Thursday, August 25, 2011

PECULIAR KENYANS


“I have finally swallowed my pride and accepted what Michael Joseph said about Kenyans. We are a people with peculiar habits.” I said this as amidst the boys, you have met Martin (albeit in brief). It is he and the others who make me say this statement.

The other day, my boys and I were remembering the days when we got away with what we did.

It is only in Kenya where a lad in his right senses when busted with a lady in his father’s compound boldly says to the father “tulisoma nay eye class 8” as Martin always did. He did this with the most innocent look on his face that the father had nothing else but believe his son.

Kevin on his part was the most holy of the group, we used to tease and say that he was so holy that the devil knew him on a personal basis. He was holy because he could never lie. *wth*
Everybody lies but he would never lie. He is the reason why we never make plans in his ear shot. There was this time that we planned to sneak out of school and go to the neighbouring shopping centre for a spree.  Our plan was water tight as we were to go during the games time and sneak back before supper (usually of ugali and poorly boiled sukuma wiki).

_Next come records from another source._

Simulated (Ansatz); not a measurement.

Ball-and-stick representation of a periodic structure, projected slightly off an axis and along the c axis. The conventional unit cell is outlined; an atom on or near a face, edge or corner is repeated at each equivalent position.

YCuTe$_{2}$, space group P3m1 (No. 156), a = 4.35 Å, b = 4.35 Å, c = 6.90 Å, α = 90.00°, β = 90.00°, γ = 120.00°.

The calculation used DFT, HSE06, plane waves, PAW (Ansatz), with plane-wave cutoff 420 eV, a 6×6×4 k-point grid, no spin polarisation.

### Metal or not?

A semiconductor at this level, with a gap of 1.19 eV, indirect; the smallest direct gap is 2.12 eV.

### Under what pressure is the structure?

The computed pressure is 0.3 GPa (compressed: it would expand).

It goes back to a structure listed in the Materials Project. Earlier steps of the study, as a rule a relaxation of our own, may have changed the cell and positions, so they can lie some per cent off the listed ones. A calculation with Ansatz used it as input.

I remember that day like it was yesterday. The bloke acted nervous the whole day. He spilled the beans off his plate over lunch hour. He went for the CU lunch hour prayer to ask for forgiveness perhaps. And to top it all he mixed potassium with water in the lab during Chemistry lesson. Boy how we ran at the sound of the explosion, while he peed on himself for his acts.

That did not stop us from going over the fence. We did go but on our way back we found the deputy, yes the deputy, a man whose hand I still believe was meant to make a club for clobbering thieves but was accidentally implanted on him by God. He was waiting for us at the panya root. The guy had turned himself over to the authorities and we thought he had chickened out of the operation.

I don’t want to tell you what a beating we got. When we confronted him much later all he could say was.
“I love you guys, I don’t want to see you ruin your lives. You know God teaches us to be a brother’s keeper”

“You love us we know that, but boy you are a good example of what Judas was. Msaliti wewe! ” was all Martin could say his backside to sore to allow him to vent his anger.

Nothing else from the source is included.